Invader of Iraq gets top job at Uni (part 2)

Ciaron O’Reilly asked me to go along to the protest at St Stephens Cathedral in Brisbane last Sunday, 26 November 2010.

He asked me to shoot some video and put it up on the BushTelegraph. At Ciaron’s request Tony Robertson (aka ‘culture boy’ on YouTube) also shot some video of the protest outside St Stephens cathedral..

Apologies for the sound in the interviews with Jim Dowling and Sean O’Reilly.

I was last inside St Stephens when the Americans were escalating the war in Vietnam in the mid 1960s. Mass was said in Latin back then.

I was taken there by my Dad. My father was asked after mass by the priest to take a homeless man to find his lost sister. My dad carried out the priest’s request but it took us many hours to find his sister’s address,  driving around Sandgate, Redcliffe and Scarborough — a long way from St Stephens, especially in the crappy car that Dad drove. I remember how mad with worry our mum was when we got home after dark. We lived on a farm in Moggill on the outskirts of Brisbane far from both Scarborough and St Stephens.

St Stephens was a very different church back then, less grandiose and more connected to the people. Last Sunday you could not hear let alone understand what the priest was saying.

But the catholic church had similar problems with war mongering back in the 1960s too.

There was open support for the Vietnam war by high profile Catholics like US President Kennedy, General Diem and Marshall Ky of South Vietnam.

I noticed a strong Vietnamese contingent at mass on Sunday.

However, unlike now, the leader of the Labor party at the time, Arthur Caldwell, a devout Catholic, refused to support the war in Vietnam.

Caldwell was opposed on the basis that it was a civil war between North and South Vietnam and had nothing to do with Australia. Arthur Caldwell was famous for his racist gibe ‘Two Wongs don’t make a white’. His opposition to the war was supported by a large section of the union movement that organised protest and industrial action.

Nonetheless that unjust war took the lives of millions of Vietnamese people in the same way that the war in Iraq has. Australia was divided over the war in Vietnam. many supported the US alliance. Things have changed lttle there.

Pictured here are some of the opponents of the war in Brisbane who some readers may recall.

They were meeting across town from St Stephens in Trades Hall organising a protest against the visit to Australia by the President of South Vietnam, Marshall Ky. This photo is taken from the Graham Garner Collection 1966, It was shot by Grahame during the controversial Ky visit to Brisbane and is published here with the permission of the Fryer Library at the University of Queensland.

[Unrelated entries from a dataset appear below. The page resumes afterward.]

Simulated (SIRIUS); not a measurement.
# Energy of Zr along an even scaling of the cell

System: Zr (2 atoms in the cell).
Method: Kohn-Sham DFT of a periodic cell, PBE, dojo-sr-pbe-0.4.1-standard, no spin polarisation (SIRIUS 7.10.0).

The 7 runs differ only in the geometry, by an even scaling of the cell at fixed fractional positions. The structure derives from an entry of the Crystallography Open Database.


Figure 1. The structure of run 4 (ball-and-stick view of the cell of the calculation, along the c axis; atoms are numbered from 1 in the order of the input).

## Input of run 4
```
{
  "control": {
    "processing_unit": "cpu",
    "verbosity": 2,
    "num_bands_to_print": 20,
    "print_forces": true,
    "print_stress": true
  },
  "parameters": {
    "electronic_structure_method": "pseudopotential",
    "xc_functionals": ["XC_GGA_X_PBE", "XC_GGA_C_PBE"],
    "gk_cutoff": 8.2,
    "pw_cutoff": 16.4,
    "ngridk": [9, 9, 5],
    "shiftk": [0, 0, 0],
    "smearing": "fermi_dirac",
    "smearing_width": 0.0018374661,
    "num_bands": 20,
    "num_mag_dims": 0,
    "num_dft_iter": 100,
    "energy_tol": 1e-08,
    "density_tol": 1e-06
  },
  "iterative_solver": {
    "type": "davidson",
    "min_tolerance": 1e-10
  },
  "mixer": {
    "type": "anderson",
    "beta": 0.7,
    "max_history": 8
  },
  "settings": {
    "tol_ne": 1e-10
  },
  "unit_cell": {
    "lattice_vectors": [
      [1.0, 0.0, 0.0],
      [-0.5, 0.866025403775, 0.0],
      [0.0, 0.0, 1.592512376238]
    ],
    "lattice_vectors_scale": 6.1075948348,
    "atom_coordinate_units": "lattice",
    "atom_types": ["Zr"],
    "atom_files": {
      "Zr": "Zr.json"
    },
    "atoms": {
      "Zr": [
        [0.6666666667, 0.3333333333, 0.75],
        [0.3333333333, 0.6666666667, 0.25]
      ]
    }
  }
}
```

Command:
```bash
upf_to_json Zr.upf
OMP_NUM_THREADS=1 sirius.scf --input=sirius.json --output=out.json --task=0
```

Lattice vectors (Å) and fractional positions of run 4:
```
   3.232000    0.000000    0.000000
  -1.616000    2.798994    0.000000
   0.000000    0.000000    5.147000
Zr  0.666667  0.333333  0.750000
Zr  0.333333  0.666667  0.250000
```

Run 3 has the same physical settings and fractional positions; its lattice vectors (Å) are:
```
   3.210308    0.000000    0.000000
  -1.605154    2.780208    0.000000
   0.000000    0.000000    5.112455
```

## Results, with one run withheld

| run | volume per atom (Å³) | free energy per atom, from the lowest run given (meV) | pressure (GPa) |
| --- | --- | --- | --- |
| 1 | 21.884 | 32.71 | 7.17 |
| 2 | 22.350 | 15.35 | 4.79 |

The tall man in the centre is Alex McDonald the secretary (at that time) of the Queensland Trades and Labour Council. To his left is Hughie Hamilton from Building Workers Industrial Union. The woman on their right is the President of the Brisbane Housewives Association, Gabby Horan. The two younger men I don’t know. Of course the opponents of the war were called a nest of Communists by the Premier of Qld, Frank Nicklin.

Hughie and Alex were members of the Communist Party of Australia which had a principled opposition to the war in Vietnam.

Ian Curr
1 December 2010

One thought on “Invader of Iraq gets top job at Uni (part 2)

  1. Ian asks the question about “Give unto Caesar”. Please allow me the indulgence of a brief biblical exegesis.

    Matthew 22:19 Show me the coin used for paying the tax.” They brought him a denarius, 20 and he asked them, “Whose image is this? And whose inscription?”

    21 “Caesar’s,” they replied.

    Then he said to them, “So give back to Caesar what is Caesar’s, and to God what is God’s.”

    The new testament was written during and/or after the rebellion against Rome in the 6th decade. For several years the Romans were evicted from Judea and Samaria and the country was under indigenous self rule. During this period of self rule, “freedom coins” were minted and Roman coins were boycotted. Many of the freedom coins were Roman coins with Caesar’s face on it that were re-stamped (soft metal) with Hebrew holy symbols.